Miller regrets backing President George W Bush in 2004: “I’ve got nobody to blame but myself because I voted for him. I thought it was all terrorism, terrorism, but I was misled. I’d never vote for him again.”
Bush was in Dumfries on Friday to open the marines’ new $90m museum at Quantico. With its spire reflecting the angle of the famous flag planted by the marines at Iwo Jima, it would have been the perfect place for the commander-in-chief to savour victory.
“Years from now, when America looks out on a democratic Middle East growing in freedom and prosperity, Americans will speak of the battles like Falluja with the same awe and reverence that we now give to Guadalcanal and Iwo Jima,” Bush said hopefully.
History is more likely to record that it was here that Webb, a highly decorated ex-marine and former Republican navy secretary under Ronald Reagan, delivered a crippling blow to Bush’s presidency. Webb’s 8,805 majority in Virginia tipped control of the Senate to the Democrats after they had already won a projected 33-seat majority in the House of Representatives.

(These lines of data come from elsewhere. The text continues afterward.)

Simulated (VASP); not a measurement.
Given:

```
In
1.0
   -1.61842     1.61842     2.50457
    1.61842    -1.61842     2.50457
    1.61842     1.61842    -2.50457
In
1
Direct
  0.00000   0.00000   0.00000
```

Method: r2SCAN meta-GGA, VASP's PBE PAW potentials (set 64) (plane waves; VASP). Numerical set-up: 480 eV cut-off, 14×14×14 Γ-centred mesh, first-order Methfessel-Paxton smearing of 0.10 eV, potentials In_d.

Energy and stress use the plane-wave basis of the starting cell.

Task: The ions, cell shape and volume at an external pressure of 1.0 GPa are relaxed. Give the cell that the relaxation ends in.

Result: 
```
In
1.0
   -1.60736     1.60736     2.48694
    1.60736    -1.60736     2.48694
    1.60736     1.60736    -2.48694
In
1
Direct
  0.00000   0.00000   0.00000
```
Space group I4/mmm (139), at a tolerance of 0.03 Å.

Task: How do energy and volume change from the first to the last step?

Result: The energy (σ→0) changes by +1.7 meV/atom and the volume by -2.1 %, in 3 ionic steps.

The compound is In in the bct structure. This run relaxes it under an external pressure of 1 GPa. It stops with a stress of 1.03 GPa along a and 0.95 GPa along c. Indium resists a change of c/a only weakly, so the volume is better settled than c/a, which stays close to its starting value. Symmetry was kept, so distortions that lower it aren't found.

Karl Rove, the architect of Bush’s second-term victory, had gambled that social conservatives would deliver another win, despite the war’s unpopularity. It had been his dream to build a permanent majority by persuading the “values voters” of middle America — Christian, anti-abortion, anti-gay marriage and anti-gun control — to turn out for the Republicans at the polling booth.
He had not reckoned with the gun-toting Webb, whose son is serving in Iraq; nor Jon Tester, the senator-elect for Montana, a farmer with a buzz cut and three missing fingers; nor Bob Casey in Pennsylvania, who is anti-abortion, and a clutch of other socially conservative, economically populist Democratic candidates. “I’ve never seen so much raw testosterone in my life. The smell of sweaty jockstraps from the ‘new Democrats’ is overwhelming,” scoffed Ann Coulter, the conservative commentator.
Last week a new category of voters burst on the scene: the “Blue Dog” Democrats, conservative independents and moderates who turned on the scandal-ridden bungling Republicans. The future political map of America depends on whether the victorious Democrats can hold on to their support in 2008.
Terry McAuliffe, former chairman of the Democratic national committee, is already preparing for Hillary Clinton’s likely presidential run. He believes the midterm results represent a potentially historic shift for his party.
“It was a ‘throw the Republicans out’ election. Some people voted for us reluctantly but we have a terrific opportunity to get back the Reagan Democrats we lost in the 1980s,” he said.
Will Clinton be able to rally the Blue Dogs to her banner or will they flock to her rival, Senator John McCain, the Republican front-runner? Could a political newcomer such as Senator Barack Obama capture their imagination? Perhaps the most important lesson of the midterms is that no party or person can take American voters for granted.